Is the set of identities of a single binary operation densely ordered under this strict partial order?

Question

This is somewhat similar to my previous question, here: Is the partial order of equational theories of a single binary operation dense?, but slightly different. Consider the set $S$ of identities of a single binary operation $\{*\}$. So, for example, the commutative identity $(x*y)=(y*x)$ is in $S$. I define a relation $<$ on $S$ by saying that, given identities $E$ and $E'$ in $S$, $E < E'$ holds iff $E$ can be derived from $E'$, but not vice versa. It is easy to prove that $<$ is a strict partial order. My question is, is the order dense? That is, if $E < E'$, does there exist a $E''$ in $S$ such that $E<E''<E'$?

Answer 1

The answer is No, the order is not dense.

Let $E'$ be the identity $x=y$ and let $E$ be the identity $$ (x*((y*x)*x))*(y*(z*x))=y. $$ Then $E<E'$ and there is no strictly intermediate identity $E''$. The reason for this is that $E'$ axiomatizes the trivial variety in this language (as is easily seen) while $E$ axiomatizes a minimal variety in this language (which is not easily seen).
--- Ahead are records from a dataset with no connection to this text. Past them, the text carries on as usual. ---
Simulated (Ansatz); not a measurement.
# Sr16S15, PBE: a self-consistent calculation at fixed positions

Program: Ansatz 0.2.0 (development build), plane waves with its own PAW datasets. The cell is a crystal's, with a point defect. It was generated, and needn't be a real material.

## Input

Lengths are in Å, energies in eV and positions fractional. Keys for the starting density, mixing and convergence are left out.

For the not-easily-seen part, I am using one of the results of the paper

Short Single Axioms for Boolean Algebra
William McCune, Robert Veroff, Branden Fitelson, Kenneth Harris, Andrew Feist, Larry Wos
Journal of Automated Reasoning volume 29, pages 1-16 (2002)

They prove that $E$ is the shortest single axiom for the Sheffer stroke (NAND or NOR) operation.